First, the General Court erred in law in interpreting Article 22(1) EUMR so that it empowers a Member State with national merger control laws to make a request for a referral to the Commission of a concentration that does not qualify for review under its national merger control laws.
Second, the General Court erred in law in rejecting Illumina’s plea that the referral request was made out of time by misinterpreting the meaning of the words ‘made known’ in Article 22 EUMR. It erred in its conclusions that time starts running for a referral by a Member State to the Commission only from when the merging parties specifically provide to the Member State’s authorities sufficient material for them to be able to make a preliminary assessment of whether the merger could qualify for referral.
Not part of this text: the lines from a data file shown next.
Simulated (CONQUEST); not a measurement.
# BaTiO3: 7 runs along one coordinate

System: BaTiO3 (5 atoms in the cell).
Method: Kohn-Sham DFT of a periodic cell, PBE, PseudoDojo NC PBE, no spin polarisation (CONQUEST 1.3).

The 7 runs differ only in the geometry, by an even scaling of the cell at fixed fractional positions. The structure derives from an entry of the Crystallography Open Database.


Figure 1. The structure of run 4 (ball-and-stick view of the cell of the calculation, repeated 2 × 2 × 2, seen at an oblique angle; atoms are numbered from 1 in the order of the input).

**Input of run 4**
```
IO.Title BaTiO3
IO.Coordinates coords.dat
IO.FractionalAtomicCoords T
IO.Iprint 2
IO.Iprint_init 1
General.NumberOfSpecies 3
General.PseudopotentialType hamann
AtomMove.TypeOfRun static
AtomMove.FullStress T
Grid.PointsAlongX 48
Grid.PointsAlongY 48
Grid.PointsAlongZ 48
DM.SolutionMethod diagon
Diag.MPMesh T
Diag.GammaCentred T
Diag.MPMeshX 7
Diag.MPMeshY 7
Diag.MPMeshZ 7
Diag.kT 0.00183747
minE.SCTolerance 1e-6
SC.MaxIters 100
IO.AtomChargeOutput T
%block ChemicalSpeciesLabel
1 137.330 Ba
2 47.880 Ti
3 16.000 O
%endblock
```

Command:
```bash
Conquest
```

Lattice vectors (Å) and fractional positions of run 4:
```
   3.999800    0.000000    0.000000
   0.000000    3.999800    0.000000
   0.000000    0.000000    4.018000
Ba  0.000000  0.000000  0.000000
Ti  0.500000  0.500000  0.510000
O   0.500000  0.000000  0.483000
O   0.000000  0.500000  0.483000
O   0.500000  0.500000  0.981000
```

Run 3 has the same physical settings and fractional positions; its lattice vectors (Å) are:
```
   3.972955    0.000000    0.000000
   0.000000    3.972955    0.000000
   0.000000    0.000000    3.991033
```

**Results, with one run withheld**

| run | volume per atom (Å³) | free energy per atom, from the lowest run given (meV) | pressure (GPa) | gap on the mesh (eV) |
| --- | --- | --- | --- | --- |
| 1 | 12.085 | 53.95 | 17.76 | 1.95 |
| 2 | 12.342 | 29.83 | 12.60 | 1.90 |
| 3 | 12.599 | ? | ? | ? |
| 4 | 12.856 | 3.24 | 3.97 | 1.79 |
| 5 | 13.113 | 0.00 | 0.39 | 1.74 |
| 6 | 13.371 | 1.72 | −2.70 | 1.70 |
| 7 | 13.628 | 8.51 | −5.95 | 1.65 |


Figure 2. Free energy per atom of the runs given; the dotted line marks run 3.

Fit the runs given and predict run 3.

Having found that the Commission’s delays in sending the invitation letter were unreasonable and breached principles of legal certainty, the obligation to act within a reasonable time and the principle of good administration: (i) the General Court erred in law in finding that Illumina needed to establish harm to the rights of defence in this case; or (ii) the General Court erred in law in finding that there was no such harm.
Third the General Court erred in law in rejecting Illumina’s claim that it had a legitimate expectation that no change in Commission policy would be applied prior to the issuance of guidance and/or the Commission’s active encouragement to Member States to seek a referral was contrary to the principle of legal certainty: (i) in finding that a legitimate expectation could arise only if the assurance relied upon was directed specifically at the concentration in question; (ii) in mischaracterising the scope of the legitimate expectation; (iii) in finding that a carefully considered speech by the Commission Executive Vice-President responsible for competition did not emanate from the EU administration; and/or (iv) in finding that the Executive Vice-President’s assurance that the Commission would continue its policy of discouraging Member States from requesting referrals (pending issuance of guidance) was consistent with the Commission encouraging referral requests.
Council Regulation (EC) No 139/2004 of 20 January 2004 on the control of concentrations between undertakings (the EC Merger Regulation) (OJ 2004 L 24, p. 1).